For perspective, we turn now to Sue Gordon. She spent 30 years in the intelligence community, serving as principal deputy director of national intelligence during President Trump’s first term, the highest-ranking career intelligence official in the country at that time.

Sue Gordon, welcome back to the “News Hour.”

Sue Gordon, Former U.S. Principal Deputy of National Intelligence: Thanks. Glad to be here.

Geoff Bennett:

The president in his speech last night focused heavily on China and what he described as newly revealed intelligence about the 2020 election. Based on what has been made public, did you hear anything that changes the intelligence community’s fundamental assessment of what happened in 2020?

Sue Gordon:

No, on three levels.

Number one, that China and other nation-states are interested in influencing our elections to achieve their purposes is not new. It’s something we have been focused on specifically since 2016. So the idea that they also want to pursue advantage through that route is not new.

I didn’t see anything or hear anything that surprised me. And the other thing is, I think people just need to know, intelligence is just the beginning of a process. Intelligence is simply intent. So it is a long way, even if there are new data there, from new data that says China has an intent to do something to getting to an activity, to an impact and to an outcome.

And so 2020 is settled. It’s settled, right? There’s just nothing in there that changes that. But it’s not just the intelligence assessment of intention. It is the far broader assessment that we looked at the election, and it was sound, and saw no evidence of impact.

Geoff Bennett:

The president also suggested that intelligence about China was in some way suppressed or kept from him.

Sue Gordon:

Yes.

Geoff Bennett:

You served as principal deputy director of national intelligence during his first term.

How plausible is it that intelligence of this significance would have been deliberately withheld from the president?

Sue Gordon:

Now, remember, I’m of that community and believe in those women and men who sign up for the — to support the Constitution, but it’s — it makes no sense.

So, first, let’s go back to 2016, where the intelligence community was screaming at the top of its lungs of Russian intention to influence our elections beginning of the first Trump administration. So it has from that point been an incredible focus of the intelligence community.

And the other thing I think that gets lost when President Trump talks about himself and that people are interested in harming him, when intelligence looks at activities, it is those activities that are intended to undermine our nation, our democracy.

So the idea that you would have this group of people who spend their lives keeping America safe for democracy would somehow keep information about foreign attempts to undermine that same thing they serve is just — doesn’t work.

And look at 2016 with how much effort we put into it, even though in those years President Trump wasn’t as interested in hearing it from us.

Geoff Bennett:

Is there an irony here, an unfortunate irony, that by repeatedly suggesting that American elections are in some way compromised, that the president is advancing one of the objectives by countries like Russia and China, objectives that they have pursued?

Sue Gordon:

Yes, 100 percent.

And I think — I think — I’m pretty sure I said it to President Trump in the first administration, and I will say it again. The grand bargain of a democracy is that anyone can run for office and everyone accepts the outcome. And when things happen to change that bargain and let Americans believe that maybe that’s not true, that has served the purpose of our adversaries and competitors.

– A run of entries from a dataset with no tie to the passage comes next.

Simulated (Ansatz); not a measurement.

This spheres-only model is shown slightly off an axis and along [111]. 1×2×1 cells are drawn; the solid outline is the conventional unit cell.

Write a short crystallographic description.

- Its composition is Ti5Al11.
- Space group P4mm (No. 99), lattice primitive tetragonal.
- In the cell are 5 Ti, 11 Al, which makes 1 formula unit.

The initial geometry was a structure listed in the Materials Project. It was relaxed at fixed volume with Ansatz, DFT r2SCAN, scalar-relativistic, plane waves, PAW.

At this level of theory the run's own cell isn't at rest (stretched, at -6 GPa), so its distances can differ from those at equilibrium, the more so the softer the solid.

And so they don’t even have to achieve any real effect if we just increasingly distrust that which is so fundamental to who we are. In other words, the greatest threat to America is that we stop believing in ourselves. And when the president sows this kind of, in my estimation, ill-founded discontent about our institutions, he’s in fact done that work.

Geoff Bennett:

One thing that can be confusing for the American people who are watching all of this unfold is that there is this conflation of a very real intelligence threat posed by China and all of these claims that aren’t supported by the evidence.

So, how do you separate legitimate concerns about foreign influence and cyber vulnerabilities from unsupported claims that an election result was in some way corrupted?

Sue Gordon:

Yes, so that’s a really great question.

I think the intelligence community can be accused of being arcane in its language sometimes, but it is very transparent about how much work is going on by adversaries to influence our campaign, and that is by supporting different candidates, by putting money into our system, to getting information to understand how they might shape what our voters believe.

That’s influence. And that is very real, very possible, very aggressive, and hard to counter, because that is just working democracy the way it works.

The other piece is interference, and that is physically doing damage and changing one vote for A to one vote to B. That is really hard to do. And, again, since 2016, there’s been so much work. The beginning of this episode on “News Hour” was very clear in terms of how much work has been — gone on to make sure that our election process is secure.

And the other thing that’s really a strength of our election process is that it is run locally. And so the idea that someone would be able to get into it and create a systemic effect that would matter is vanishingly small, even though you have to watch it all the time.

But, right now, I just think that difference between influence, which is shaping opinion, which is going on right now, and interference, which is changing outcome, is still very clear and where our assessment falls.

Geoff Bennett:

Sue Gordon, always good to speak with you. Thanks for joining us.

Sue Gordon:

You bet. Great to see you.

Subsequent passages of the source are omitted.